• Luke Malone

How do I pay myself as a limited director?

Updated: Apr 7

I am often asked how do I or how should I pay myself?

In 2022 there are some considerable changes to each allowance and a new tax!!

If you are a ltd company owner/director - Below are the most tax efficient ways you can start paying yourself, as with all things accounts related there are slight nuances and it is best to seek guidance from your accountant if unsure.

1) £9,100 salary (tax-efficient, no NI admin)

  • At this salary level there is very little admin involved

  • There will be no income tax, Employers or Employee NI payable at all

  • Please note: This salary level is above the Lower Earnings Limit for National Insurance required, in order to qualify for state benefits (the limit is the same as last year £120 per week / £6,396 per year)
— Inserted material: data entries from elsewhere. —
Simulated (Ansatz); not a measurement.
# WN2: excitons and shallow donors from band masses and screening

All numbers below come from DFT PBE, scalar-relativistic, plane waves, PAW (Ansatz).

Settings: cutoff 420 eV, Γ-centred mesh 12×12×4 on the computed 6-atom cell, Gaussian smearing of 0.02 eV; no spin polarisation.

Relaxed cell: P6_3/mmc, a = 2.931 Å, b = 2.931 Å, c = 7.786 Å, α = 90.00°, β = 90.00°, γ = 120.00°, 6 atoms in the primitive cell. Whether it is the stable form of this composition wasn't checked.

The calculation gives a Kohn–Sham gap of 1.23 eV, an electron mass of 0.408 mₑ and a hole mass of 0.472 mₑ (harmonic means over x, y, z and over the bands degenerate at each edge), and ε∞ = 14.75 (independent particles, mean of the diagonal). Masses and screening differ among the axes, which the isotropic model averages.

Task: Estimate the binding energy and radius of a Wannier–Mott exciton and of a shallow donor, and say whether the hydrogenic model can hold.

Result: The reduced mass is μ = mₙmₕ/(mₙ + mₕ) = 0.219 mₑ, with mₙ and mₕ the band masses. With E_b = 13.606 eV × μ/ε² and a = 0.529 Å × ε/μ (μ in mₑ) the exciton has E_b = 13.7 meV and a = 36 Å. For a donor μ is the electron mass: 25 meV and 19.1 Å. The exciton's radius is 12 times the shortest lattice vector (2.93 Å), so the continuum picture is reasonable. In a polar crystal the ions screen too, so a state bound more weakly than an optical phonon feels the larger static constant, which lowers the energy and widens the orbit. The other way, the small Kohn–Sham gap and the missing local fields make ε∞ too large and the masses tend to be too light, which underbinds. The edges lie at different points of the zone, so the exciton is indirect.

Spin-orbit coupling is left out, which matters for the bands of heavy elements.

2) £11,908 salary (slightly more tax-efficient, some NI admin)

  • This year this is the most tax efficient way to pay yourself if you are a sole director

  • There is a small tax advantage to taking a £11,908 salary compared to £9,100 of £191.21

  • You pay £422.60 in Employers NIC however this is tax deductible of course

  • There may be some admin costs associated with accounting for Employers’ NICs at this salary level; it depends on your own circumstances e.g. an established monthly accountant

3) £12,570 salary (This is the most tax-efficient if you have 2+ employees)

  • You must claim employment allowance to benefit from this find out more about the EA and see a calculation here

  • The EA will refund any Employers’ NICs your company pays, up to a maximum of £5,000.

  • You can go back 4 years to claim on any EA you were entitled to

  • You will make a tax saving of £659.30 compared to the £9,100 salary above

Do you know about Dividends?

After you have decided upon the right salary level to pay yourself (and any employees) during the tax year, any remaining profits can be distributed to the company’s shareholders in the form of dividends, which are taxed as follows:

  • 8.75% (basic rate)

  • 33.75% (higher rate)

  • 39.35% (additional rate)

There is also a £2,000 dividend allowance which sits within your existing tax bands.

Dividends are taxed as the ‘top slice’ of income, so after you have taken into account your salary, and any other earnings and investment income.